Inland Waterways to Joyful Amsterdam!

Inland Waterways to Joyful Amsterdam!

Canal cruising in Amsterdam

Den Helder is one of the spots where you can easily get from the North Sea to Holland’s inland waterways – the lakes and canals. We wanted to know more about this peculiar country, and what would be a better way to do that, than boating along its canals!

Den Helder in the morning mist – the shapes in the background are not churches and temples, they are warships!

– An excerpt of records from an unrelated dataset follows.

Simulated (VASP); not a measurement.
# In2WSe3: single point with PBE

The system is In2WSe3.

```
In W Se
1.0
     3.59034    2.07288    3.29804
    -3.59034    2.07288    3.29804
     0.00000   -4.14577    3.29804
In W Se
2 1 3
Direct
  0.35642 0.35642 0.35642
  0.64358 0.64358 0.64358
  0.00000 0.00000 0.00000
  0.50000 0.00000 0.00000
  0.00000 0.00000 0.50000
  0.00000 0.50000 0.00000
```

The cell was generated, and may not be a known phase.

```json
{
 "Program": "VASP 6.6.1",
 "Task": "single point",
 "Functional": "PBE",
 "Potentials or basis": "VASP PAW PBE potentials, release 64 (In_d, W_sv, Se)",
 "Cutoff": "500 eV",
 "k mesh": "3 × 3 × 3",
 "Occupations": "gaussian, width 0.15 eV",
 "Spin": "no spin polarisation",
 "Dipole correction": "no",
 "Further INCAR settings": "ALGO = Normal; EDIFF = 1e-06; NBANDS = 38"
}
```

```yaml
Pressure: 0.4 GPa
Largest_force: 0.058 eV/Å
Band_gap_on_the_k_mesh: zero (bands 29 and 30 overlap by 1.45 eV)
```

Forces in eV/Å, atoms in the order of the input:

You can travel along the canals on a sailboat without taking the mast down via the standing mast route – Staande Mast – from Delfzijl in the north to Vlissingen (Flushing) in the south. However, for our draft – 2 metres – there are a couple of places not deep enough on the northern part of the route. That’s why we chose to sail as far as Den Helder. It’s a big naval base, and the Royal Navy Yachtclub was a convenient spot to come and go. We rested there a couple of nights, then motored across the Waddensee to the locks at Den Oever.

It was quite exciting going through the locks, particularly as we had to go together with many other boats and ships. But we got out of the other end in one piece, and found ourselves in the lake IJsselmeer. Time to say goodbye to the tides for a while!


It was calm, so we motored across the lake and arrived in a small town called Enkhuizen in the evening. We tied off to a big town quay, as it seemed very quiet, and we had no desire to maneuvre our lazy beast of a boat in a tight marina. And now for a nice evening walk into this pretty little town!

Enkhuizen, together with many small towns of the area, had its heyday in the 17th century, when it was a major port in the North Sea. This large bay, formerly known as Zuidersee, was dammed in the early 20th century, and since then, a lot of its area has been claimed for agriculture. I don’t believe Enkhuizen has changed much since those old times – quaint, narrow houses lean against each other along the canals, and the bells of Drommedaris, the town gate, play cheerful tunes day and night.

There are countless waterfront restaurants and bars, but we found a fish shop by the first bridge and had cod for dinner at home. The next morning we continued through a lock into Markermeer, another lake. The lakes are very shallow – Markermeer is just over 3 metres deep. At first the depth reading made us hold our breath, but after a while you actually get used to it! Our charts were very accurate, and the lake bottom absolutely flat, so there was really nothing to worry about.

We had a great downwind sail across the whole lake, which took a few hours. Then we reached the shipping lane bound for Amsterdam, and boy, it was busy with traffic – long, narrow cargo ships, tugboats and rafts. Approaching the city, we went through an opening bridge and one more lock, quite easily and routinely, and so we had arrived in Amsterdam!

For the first time in the history of this blog, it’s actually now up-to-date – we are still here in Amsterdam! It’s hard to find time to write during passages, but you can follow our Facebook and Instagram pages to see what’s going on!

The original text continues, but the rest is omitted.